The Santa Clara startup, created by Nanosolar founder Martin Roscheisen, wanted to grow “real” diamonds in a lab. Unlike synthetic diamonds, these would be hatched from a sliver of a natural, mined diamond as the substrate.

After two years of experiments with failed diamond-growing reactors, Roscheisen’s team says it cracked the code. Now the company claims to be able to grow hundreds of diamonds that are up to nine carats in just two weeks in a lab.

The breakthrough was enough to convince ten billionaires and members of Silicon Valley tech royalty to invest.

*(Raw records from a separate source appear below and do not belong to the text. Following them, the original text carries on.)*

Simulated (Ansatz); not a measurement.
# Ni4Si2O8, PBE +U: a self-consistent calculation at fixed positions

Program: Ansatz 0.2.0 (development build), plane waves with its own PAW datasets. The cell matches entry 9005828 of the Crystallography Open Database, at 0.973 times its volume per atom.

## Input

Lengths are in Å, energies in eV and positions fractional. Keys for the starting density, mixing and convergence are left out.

Diamond Foundry has closed three rounds of financing from individuals including actor Leonardo DiCaprio, Twitter/Medium founder Evan Williams, Zynga founder Mark Pincus, One Kings Lane cofounder Alison Pincus, SUN Microsystems founder Andreas Bechtolsheim, Facebook cofounder Andrew McCollum, former Facebook COO Owen van Natta, Marc Benioff’s private-investment manager Mark Goldstein, Sequoia Capital’s David Spector, former eBay President Jeff Skoll, Scott Banister, Vast Ventures, and many others.

DiCaprio starred in the movie “Blood Diamond” and has since taken on some related activism against the industry, which has been heavily criticized for its negative environmental impact and child labor.

The company says it has raised less than $100 million to date — which is significant considering the startup just publicly launched on Wednesday morning. Roscheisen, the company’s CEO, was in the same Ph.D. program at Stanford as Google’s Larry Page and Sergey Brin.

While Diamond Foundry is making the diamonds, it isn’t designing jewelry. Instead, it has a marketplace with about 200 partnering designers who buy the crystals from Diamond Foundry, put them in their rings, bracelets, and necklaces, then sell them straight to consumers online. The designer purchases are currently the startup’s only source of income.

By buying diamonds through Diamond Foundry, the designers can avoid giving a cut of the money to traditional outlets like De Beers or Tiffany’s. That doesn’t mean Diamond Foundry is selling its jewels at a discount though.

While synthetic diamonds tend to cost about 30% less than naturally made and mined diamonds, Diamond Foundry says its product will cost about the same, if not more, than market value.